The scene at Pour the Core Festival at Peconic Bay Winery

Pour the Core, the cider fest at Peconic Bay Winery, couldn’t have been better. The sky was blue, the temperatures comfortable and the ciders plentiful.

Some 700 people attended this first-ever cider festival on the Long Island’s North Fork on Oct. 20 and some 26 producers poured almost 50 different ciders. Also, there were wines from the festival’s host and beers from five brewers, food from Riverhead’s Maple Tree BBQ and well as t-shirt purveyors and, gasp, a cigar seller (those fumes overwhelmed the delicate apple scents of ciders being poured too near).

Pouring True Believer Cider at Pour the Core.

For me, this event was about cider. Many producers offered fruit and spice flavored cider variations, but purist that I am, I shunned most them.

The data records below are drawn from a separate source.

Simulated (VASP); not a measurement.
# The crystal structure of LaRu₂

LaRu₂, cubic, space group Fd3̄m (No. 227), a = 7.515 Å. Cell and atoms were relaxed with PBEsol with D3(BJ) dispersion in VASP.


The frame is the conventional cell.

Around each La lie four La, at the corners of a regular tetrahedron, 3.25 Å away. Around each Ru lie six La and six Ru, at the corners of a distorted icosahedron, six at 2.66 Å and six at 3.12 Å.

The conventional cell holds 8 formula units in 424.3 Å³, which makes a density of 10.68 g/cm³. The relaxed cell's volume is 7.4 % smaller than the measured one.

The choices included a dozen from New York, others from New Hampshire, Vermont, California and Oregon, a handful from England and one from Spain. Alas, none of the wonderful farmhouse ciders of Normandy, France, were to be found.

Still, there were many wonderful ciders to taste. Ciders made from eating apples, ciders from cider-specifc apples (such as crab apples), single varietal ciders and blends. There were ciders almost as full bodied as some beers and, regrettably, some that were little more than flavored water. There were ciders fermented with cider yeast, Champagne yeast, and even ciders produced using Irish Stout and Belgian Trappist ale yeasts. There were apple ciders, pear ciders (called perry in England), ciders made from concentrated apple juice with added water, and some with added malic acid and sugar and other sweeteners. Lord knows why. And, yes, a hopped cider.

Festival participants appeared to like McKenzie’s Seasonal Reserve

My tasting notes (ciders listed alphabetically):

Anthem Hopped Cider.  From Wandering Aengus Ciderworks in Oregon. Honey Crisp, Gala, Granny Smith, and Golden Delicious apples form the base. It’s dry hopped with Cascades. Apple cider meets Sierra Nevada Pale Ale. Weird.

Angry Orchard Traditional Dry, Boston Beer Co.’s entry, is golden with intense, complex apple flavors.

Aspall Dry Draft Suffolk Cyder. From England, this off-dry, balanced cider offers up baked apple flavors.

Bellwether Liberty Spy, from the Finger Lakes. A hearty semi-dry cider made from Liberty and Spy apples. Comes off more dry than sweet.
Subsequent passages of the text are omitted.